By Fuxiong
The banana was meant to be eaten, but in telling me his story, Shamsuddoha was waving it and hitting the table with it. It was soon bruised. He was too agitated to eat, particularly when he recounted the moment when he confronted his site manager. “Then who is responsible if accident happening during lifting time?” Shamsuddoha, 32, asked the superior. “But site manager say, ‘I say you general worker, means you general worker. No need for supervisor.'”
That fateful day when Shamsuddoha took a stand probably cost him his job. A few days after that conversation, “office madam” phoned him. That would be on or around 18 June 2014. She told him the company was not going ahead to convert his In-principle Approval into a Work Permit.
He had been in the job just eleven days.
“I ask why cancel,” recounts the experienced Bangladeshi worker who’s been working in Singapore (different companies) for eight years, “but she not really give me reason.”
“I think the company just don’t want me.”

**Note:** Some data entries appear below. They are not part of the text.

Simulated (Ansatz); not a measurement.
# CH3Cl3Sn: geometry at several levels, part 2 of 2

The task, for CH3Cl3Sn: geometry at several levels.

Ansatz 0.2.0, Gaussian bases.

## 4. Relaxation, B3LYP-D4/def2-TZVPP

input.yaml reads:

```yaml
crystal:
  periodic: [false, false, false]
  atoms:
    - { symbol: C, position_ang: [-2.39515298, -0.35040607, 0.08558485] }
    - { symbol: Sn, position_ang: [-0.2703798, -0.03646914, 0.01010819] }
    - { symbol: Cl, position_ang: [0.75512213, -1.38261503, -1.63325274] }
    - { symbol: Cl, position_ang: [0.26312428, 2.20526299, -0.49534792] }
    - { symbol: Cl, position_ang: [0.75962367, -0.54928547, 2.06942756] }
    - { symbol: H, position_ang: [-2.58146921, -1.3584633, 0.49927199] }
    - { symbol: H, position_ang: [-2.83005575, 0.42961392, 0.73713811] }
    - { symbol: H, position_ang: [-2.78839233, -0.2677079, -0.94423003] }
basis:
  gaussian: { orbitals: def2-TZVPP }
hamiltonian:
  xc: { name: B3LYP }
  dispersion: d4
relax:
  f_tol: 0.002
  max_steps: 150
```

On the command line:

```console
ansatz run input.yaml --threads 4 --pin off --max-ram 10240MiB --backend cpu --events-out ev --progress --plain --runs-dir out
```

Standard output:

Shamsuddoha’s accreditation badge as lifting supervisor
Shamsuddoha joined the company because the job offered was that of a lifting supervisor — that’s the person who checks that hooks and shackles are properly secured and ensures safety when heavy loads have to be mechanically lifted. He shows me his accreditation badge to prove that he’s qualified for the job, and in fact, he’s been a lifting supervisor before in a previous job.
“I have contract. It say ‘lifting supervisor’,” he emphasises. However, for reasons not clear to him, Hua Xin Construction and Engineering Pte Ltd wanted him to do a general worker’s job — hacking, shovelling and sweeping. Naturally, he was not happy.
He is particularly unhappy because he paid $2,600 to secure this job. He wants his money back. “I inform office: ‘You give me back agent money.’ But they don’t want to return my money. They say they not taking my money.”
“Then company buy ticket for June 23,” he adds. “But how can I go back. I pay so much money and go back no job? I die, like that.”
“I go MOM complain.”
Up to this point in the interview, I have assumed that the ‘agent money’ was paid in Bangladesh and was thus outside Singapore’s jurisdiction. “How do you expect MOM to help you with that?” I ask.
Shamsuddoha corrects me. The money was paid in Singapore, he says, and therefore is very much a matter that MOM can look into, even though the job was arranged through contacts while he was back home in Bangladesh. After eight years in Singapore, he is familiar with the rules. According to him, the middleman was a certain Porimul (spelling based on Shamsuddoha’s pronunciation) who works in a sister company of Hua Xin. Porimul is also a foreign worker.
Porimul asked for $2.600 to arrange the job. Shamsuddoha then wired the money to a close friend of his named Moshur who is working in Singapore , and asked Moshur to pay Porimul on his behalf. Shamsuddoha is confident that Moshur will confirm to MOM that the money was paid here. “He is same village, my good friend. That’s why I trust him for send money to him.”
It is because Porimul was working in a sister company of Hua Xin that Shamsuddoha believes — and now alleges — that the company benefitted, at least in part, from the $2,600 he remitted. Proving that might be difficult, though. The office denied having received any of that fee.
MOM appears to be taking Shamsuddoha’s complaint seriously. They have opened an investigation into the matter. Meanwhile, they’ve told Shamsuddoha that he can look for a new job to transfer to.
“They give me paper — have five agent name. I call the Ang Mo Kio agent already to ask for job,” he says, finally peeling the wreck of a banana.
In the meantime, it is not clear who is watching out for safety at the worksite.
This story illustrates a rather common situation: that of a worker getting a job through unregistered ‘agents’ who are often themselves foreign workers. The law may require agents to be licensed and to abide by the rules, including (a) one which states that an agent must refund 50% of the fee if an employee is terminated within six months of starting a job and (b) another which states that no fee may exceed one month’s salary for each year of contract duration, but the entire regulatory framework becomes meaningless if informal agents play as large a role as they seem to be doing nowadays.
In Shamsuddoha’s case, rule (b) is surely violated, and unless MOM gets very tough with Porimul, there is a real possibility that Shamsuddoha may not get his 50% refund — rule (a). Any company that uses informal, unlicensed agents should also be taken to task, otherwise there won’t be enough disincentive to change the behaviour of the ultimate source of demand.